The Daevabad Trilogy, book one
Published Nov 2017 by Harper Voyager
Format Read: eBook I Own
Description from Goodreads:
Nahri has never believed in magic. Certainly, she has power; on the streets of 18th century Cairo, she’s a con woman of unsurpassed talent. But she knows better than anyone that the trade she uses to get by—palm readings, zars, healings—are all tricks, sleights of hand, learned skills; a means to the delightful end of swindling Ottoman nobles.
But when Nahri accidentally summons an equally sly, darkly mysterious djinn warrior to her side during one of her cons, she’s forced to accept that the magical world she thought only existed in childhood stories is real. For the warrior tells her a new tale: across hot, windswept sands teeming with creatures of fire, and rivers where the mythical marid sleep; past ruins of once-magnificent human metropolises, and mountains where the circling hawks are not what they seem, lies Daevabad, the legendary city of brass?a city to which Nahri is irrevocably bound.
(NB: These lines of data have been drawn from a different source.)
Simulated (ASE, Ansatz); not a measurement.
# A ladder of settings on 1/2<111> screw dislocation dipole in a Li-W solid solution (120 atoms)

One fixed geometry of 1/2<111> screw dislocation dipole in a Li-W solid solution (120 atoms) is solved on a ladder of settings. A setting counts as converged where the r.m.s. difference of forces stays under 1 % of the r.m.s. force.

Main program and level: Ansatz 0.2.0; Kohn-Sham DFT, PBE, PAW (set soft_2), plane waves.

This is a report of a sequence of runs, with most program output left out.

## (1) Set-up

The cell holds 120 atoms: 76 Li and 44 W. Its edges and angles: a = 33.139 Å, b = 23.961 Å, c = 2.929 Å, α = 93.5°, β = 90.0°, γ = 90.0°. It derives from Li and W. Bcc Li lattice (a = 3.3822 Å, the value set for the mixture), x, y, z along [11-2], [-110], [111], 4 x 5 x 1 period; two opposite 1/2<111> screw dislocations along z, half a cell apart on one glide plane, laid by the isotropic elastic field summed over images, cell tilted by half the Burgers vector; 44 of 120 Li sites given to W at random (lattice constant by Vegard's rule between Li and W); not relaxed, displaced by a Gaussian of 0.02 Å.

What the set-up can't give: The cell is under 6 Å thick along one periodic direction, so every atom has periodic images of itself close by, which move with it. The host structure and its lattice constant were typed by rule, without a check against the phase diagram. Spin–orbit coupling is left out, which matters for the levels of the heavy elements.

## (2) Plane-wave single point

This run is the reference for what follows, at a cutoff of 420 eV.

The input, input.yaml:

In that city, behind gilded brass walls laced with enchantments, behind the six gates of the six djinn tribes, old resentments are simmering. And when Nahri decides to enter this world, she learns that true power is fierce and brutal. That magic cannot shield her from the dangerous web of court politics. That even the cleverest of schemes can have deadly consequences.
After all, there is a reason they say be careful what you wish for . . .
One of the things I like best about fantasy is that a story can unfold into a beautiful new world when done right. This book starts out a trilogy in a fantastic new middle eastern world that came alive on the pages. Not only the beginning that took place in somewhat familiar settings, but the portion that opens up a whole new fantastic realm created by the djinn. The descriptions were vivid and I wanted to dive in and explore the world myself.
Additionally, the characters were interesting and the plotline was so rich with political, religious, and ethical layers that I was riveted. This was an intense reading experience. In a good way. I'm so excited to see how things unfold moving into book two.
Someone had described this book to me as a "gender-bent Aladdin story," and while on the barest surface it certainly meets that description, it is also so much more! Recommended for readers who enjoy rich fantasy and other cultures.